A further aspect of the present invention is to provide a system particularly suited for dimming fluorescent lighting in the passenger area of public transportation. It includes fluorescent lighting in the passenger area, a ballast for the fluorescent lighting and a dimmer. The dimmer raises and lowers the amount of light from the fluorescent lighting in a stepped fashion between a bright level suitable for allowing substantially safe movement by passengers when the public transportation is stopped and a dimmed level suitable for when the public transportation is moving. The dimmer has two circuits electronically isolated from one another, including a dimmer circuit for controlling the current flowing through the fluorescent lighting at two levels corresponding to the bright level of lighting and the dimmed level of lighting. The dimmer also has a control circuit for causing the current in the dimmer circuit to move between the two levels in a stepped fashion. The control circuit has a control switch that moves between two states, the first state resulting in the stepped change in the current in the dimmer circuit and the second state resulting in a reversal of the stepped change. The control switch may change states in response to the opening and closing of a door of the public transportation. It may include a second manually operated control switch in parallel with the first control switch.

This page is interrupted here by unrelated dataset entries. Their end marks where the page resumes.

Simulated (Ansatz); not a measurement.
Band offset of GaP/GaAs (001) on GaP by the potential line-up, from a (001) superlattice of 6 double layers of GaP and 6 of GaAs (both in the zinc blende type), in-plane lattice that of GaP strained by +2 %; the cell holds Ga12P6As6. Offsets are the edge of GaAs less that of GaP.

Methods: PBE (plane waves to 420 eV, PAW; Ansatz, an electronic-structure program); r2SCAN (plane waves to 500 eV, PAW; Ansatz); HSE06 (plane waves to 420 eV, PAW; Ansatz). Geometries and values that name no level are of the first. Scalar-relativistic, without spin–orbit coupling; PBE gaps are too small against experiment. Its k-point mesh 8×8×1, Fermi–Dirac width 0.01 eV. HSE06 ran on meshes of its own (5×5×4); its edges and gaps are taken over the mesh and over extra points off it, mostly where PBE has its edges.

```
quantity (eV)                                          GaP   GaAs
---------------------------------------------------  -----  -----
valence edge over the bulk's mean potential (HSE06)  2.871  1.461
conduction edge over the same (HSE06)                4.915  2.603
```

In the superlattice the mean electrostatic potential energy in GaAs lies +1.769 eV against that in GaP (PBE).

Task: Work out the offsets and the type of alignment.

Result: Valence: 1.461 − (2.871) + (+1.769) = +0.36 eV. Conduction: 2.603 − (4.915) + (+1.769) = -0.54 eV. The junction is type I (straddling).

Yet another aspect of the present invention is to provide a system for causing the stepped change of current in a device. The system has two parallel branches connected in series to the device. The first branch has a low impedance and the second branch has a high impedance. The low impedance branch comprises a diode bridge and transistor such that no current flows through the low impedance branch when the transistor is in the off state, but rather flows through the high impedance branch. When the transistor is in the on state, there is flow through the low impedance branch and no flow through the high impedance branch. A control switches moves the transistor between the on and off states. The control circuit may be electronically isolated from the dimmer circuit by the interaction of a light emitting diode in the control circuit and an optical transistor in the dimmer circuit.
Referring to
The control switch 28 is part of a control circuit 30 which is grounded to the black negative input 20 and includes diode D1 and resistor R1. Also part of the control circuit is a light emitting diode 32 which is part of optical coupler 34.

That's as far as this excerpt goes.